My computer had the wrong locale set.
I first did
>>> import locale
>>> locale.getpreferredencoding(False)
'ANSI_X3.4-1968'
locale.getpreferredencoding(False)
is the function called by open()
when you don't provide an encoding. The output should be 'UTF-8'
, but in this case it's some variant of ASCII.

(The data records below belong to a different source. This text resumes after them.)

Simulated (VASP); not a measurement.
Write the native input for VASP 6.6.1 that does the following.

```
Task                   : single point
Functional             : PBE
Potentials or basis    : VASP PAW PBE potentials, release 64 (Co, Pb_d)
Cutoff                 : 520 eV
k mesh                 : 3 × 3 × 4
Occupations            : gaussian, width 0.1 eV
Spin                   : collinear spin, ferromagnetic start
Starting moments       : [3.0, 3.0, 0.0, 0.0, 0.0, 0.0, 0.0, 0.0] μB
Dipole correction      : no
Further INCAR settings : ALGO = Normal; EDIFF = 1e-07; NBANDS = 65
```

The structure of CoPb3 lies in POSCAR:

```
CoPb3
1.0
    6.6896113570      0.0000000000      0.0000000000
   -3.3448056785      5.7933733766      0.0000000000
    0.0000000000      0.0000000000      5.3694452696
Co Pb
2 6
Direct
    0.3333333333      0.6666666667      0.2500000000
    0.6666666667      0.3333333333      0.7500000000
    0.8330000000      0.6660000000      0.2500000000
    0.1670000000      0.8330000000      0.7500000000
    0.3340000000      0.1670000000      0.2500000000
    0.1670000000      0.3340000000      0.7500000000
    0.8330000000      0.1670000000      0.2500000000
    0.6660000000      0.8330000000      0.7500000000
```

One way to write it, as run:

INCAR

Then I ran the bash command locale
and got this output
$ locale
LANG=
LANGUAGE=
LC_CTYPE="POSIX"
LC_NUMERIC="POSIX"
LC_TIME="POSIX"
LC_COLLATE="POSIX"
LC_MONETARY="POSIX"
LC_MESSAGES="POSIX"
LC_PAPER="POSIX"
LC_NAME="POSIX"
LC_ADDRESS="POSIX"
LC_TELEPHONE="POSIX"
LC_MEASUREMENT="POSIX"
LC_IDENTIFICATION="POSIX"
LC_ALL=
So, I was using the default Ubuntu locale, which causes Python to open files as ASCII instead of UTF-8. I had to set my locale to en_US.UTF-8
sudo apt install locales
sudo locale-gen en_US en_US.UTF-8
sudo dpkg-reconfigure locales
If you can't change the locale system wide, you can invoke all your Python code like this:
PYTHONIOENCODING="UTF-8" python3 ./path/to/your/script.py
or do
export PYTHONIOENCODING="UTF-8"
to set it in the shell you run that in.